Candidate for Egyptian Presidency to Speak at Scripps

Nawal El Saadawi, symbolic candidate for the presidency of Egypt and current Spring 2005 Visiting Scholar/Practitioner-in-residence for the Intercollegiate Women’s Studies Center at Scripps College will speak on Tuesday, March 1, at 7:30 p.m., at Balch Auditorium on the Scripps College campus. El Saadawi will lecture on, “Creativity, Dissidence and Women.” This lecture is free and open to the public on a first-come, first served basis. El Saadawi’s visit to the Claremont College community is sponsored by a Mellon Grant given to Scripps College. For more information about the lecture, please contact (909) 607-3250.

Nawal el Saadawi is an internationally known feminist, human rights activist, and writer, who has presented herself as a symbolic challenger to Mubarak’s Presidency. A trained psychologist, El Saadawi works tirelessly on behalf of women in Egypt and the Middle East. Her novels and books on the situation of women in Egyptian and Arab society have had a deep impact on successive generations of young women. She is the founder and current leader of the Arab Women Solidarity Association, which was closed by government decree in 1991.

Her writings and activism made her the target of public condemnation and even imprisonment. Former President Sadat put her in prison and she was not released until one month after his assassination. El Saadawi was forced into exile in the mid-1990s after state suppression of secular thinkers forced her abroad to work.

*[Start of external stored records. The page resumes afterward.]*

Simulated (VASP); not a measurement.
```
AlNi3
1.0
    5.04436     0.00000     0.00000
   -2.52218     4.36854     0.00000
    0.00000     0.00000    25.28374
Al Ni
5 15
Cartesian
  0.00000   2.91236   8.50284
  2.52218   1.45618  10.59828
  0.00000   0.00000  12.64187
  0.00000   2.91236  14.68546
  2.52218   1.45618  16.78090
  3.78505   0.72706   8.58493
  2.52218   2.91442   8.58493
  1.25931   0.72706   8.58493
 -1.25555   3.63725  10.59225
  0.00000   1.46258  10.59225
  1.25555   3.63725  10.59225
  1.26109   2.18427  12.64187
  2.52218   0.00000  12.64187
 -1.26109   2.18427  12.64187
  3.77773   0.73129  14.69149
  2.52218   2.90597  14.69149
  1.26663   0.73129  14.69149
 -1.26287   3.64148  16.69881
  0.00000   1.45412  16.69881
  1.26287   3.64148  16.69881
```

Award winner of several national and international literary prizes, El Saadawi has lectured all over the world. Her books have been translated into 30 languages. Now at Scripps College in Claremont, California, El Saadawi is leading a class entitled, “Internship in Feminist Activism: A Feminist Critique of 3 Holy Books.” El Saadawi lectures on the relationship between creativity and dissidence at Universities in the United States and Spain and still returns to Cairo for a portion of the year.